I’m not sure whether this take makes me an optimist amid all the chaos, or is actually the most pessimistic take of all — I’m afraid the Pistons are simply your typical, run-of-the-mill bad NBA basketball team.

The kind that finishes bottom-five in the standings (again), but not the kind that is so epically bad that it forces the kinds of wholesale changes people seem to be thirsty for.

If this team had somehow stumbled into two narrow wins within these 17 losses, it feels like the narrative would be quite different. The folks who were always skeptical of Troy Weaver’s tenure as GM would remain so (and they might be right). Those who feel like these pieces can’t really fit long-term would not change their stance. Fans might be out of patience, but they wouldn’t be out for blood.

This doesn’t feel like the team that will fire its GM for bungling its rebuild. Instead, it feels like a team that is going to end up with a win total in the low 20s, and that same GM is going to have an opportunity to maneuver through the NBA Trade Deadline, free agency, and the draft.

Monty Williams isn’t going anywhere either, no matter how much he frustrates with his use of Jaden Ivey. Williams was given a losing hand even before the team was beset by injuries up and down its lineup. We’re a quarter of the way through the season, and as more bodies return to the lineup, things are starting to come into focus. … Ivey not completely withstanding.

It feels like by the time January is over, the rotations will look a lot like what fans had been hoping and expecting since day one (again, and I can’t stress this enough, Ivey not withstanding).
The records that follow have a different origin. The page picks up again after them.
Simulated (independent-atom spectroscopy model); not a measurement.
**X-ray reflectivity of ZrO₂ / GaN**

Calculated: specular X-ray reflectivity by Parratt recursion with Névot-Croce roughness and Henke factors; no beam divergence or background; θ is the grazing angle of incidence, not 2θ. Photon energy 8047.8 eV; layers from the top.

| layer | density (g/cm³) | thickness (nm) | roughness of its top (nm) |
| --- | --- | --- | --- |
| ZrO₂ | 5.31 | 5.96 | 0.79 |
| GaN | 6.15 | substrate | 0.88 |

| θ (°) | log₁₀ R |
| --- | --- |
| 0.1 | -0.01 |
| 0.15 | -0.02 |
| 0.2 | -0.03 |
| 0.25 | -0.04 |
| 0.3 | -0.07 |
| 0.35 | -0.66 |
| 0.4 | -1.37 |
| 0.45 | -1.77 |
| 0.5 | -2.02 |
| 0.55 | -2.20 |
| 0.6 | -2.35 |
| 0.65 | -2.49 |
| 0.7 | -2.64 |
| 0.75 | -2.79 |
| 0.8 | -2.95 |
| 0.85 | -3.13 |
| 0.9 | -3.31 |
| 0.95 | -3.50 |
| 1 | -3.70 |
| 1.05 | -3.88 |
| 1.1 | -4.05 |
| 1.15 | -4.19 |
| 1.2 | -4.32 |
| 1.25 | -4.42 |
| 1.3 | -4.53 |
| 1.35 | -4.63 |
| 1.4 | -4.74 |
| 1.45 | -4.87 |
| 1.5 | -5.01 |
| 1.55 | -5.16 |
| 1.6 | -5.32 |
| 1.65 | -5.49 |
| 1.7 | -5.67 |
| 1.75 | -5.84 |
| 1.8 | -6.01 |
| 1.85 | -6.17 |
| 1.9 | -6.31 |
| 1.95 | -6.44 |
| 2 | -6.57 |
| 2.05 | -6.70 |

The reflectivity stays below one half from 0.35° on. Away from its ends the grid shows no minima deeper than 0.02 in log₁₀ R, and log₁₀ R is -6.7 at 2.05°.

We might be looking at a team that has relegated non-shooters like Ausar Thompson to bench roles, and one who might be playing Isaiah Stewart as a big off the bench who is closing lineups but not starting ones.

If Jaden Ivey can continue to improve as a defender and as a primary ball handler, it will be impossible to keep him out of the starting lineup (he says, knowing full well it is possible), and if he doesn’t then Killian Hayes will have an extended period to show he’s gone from league-worst shooter to good enough to allow a team to utilize his passing and defensive skills. If Hayes fails too, then perhaps Monte Morris will get a chance once he returns from injury.

I still think this team is bad, don’t get it twisted. But I am also seeing the slivers of progress from the individual contributors that makes me think this is going to be a team that wins 20-plus games and not the less than 10 it is currently on track for.

Thompson is making his mark as a potentially elite defender, Jalen Duren is a double-double machine, Jaden Ivey is learning to get to the rim at an elite level, Cade Cunningham is being utilized in smarter ways, and Beef Stew is at the very least a very good bench big who can defend and stretch the floor a bit. In other words, all of this feels incredibly useful to a young team.

The ingredients haven’t mixed well together, and I’m not necessarily saying a bottom-five finish should be considered an acceptable outcome. But I don’t think the Pistons are going to finish the season as one of the league’s three worst teams.

A pessimist would surely say that means this team is delaying the kinds of changes it has been clear they should have made already in the executive suite and on the floor.

To that pessimistic I would say, well, you’re probably right.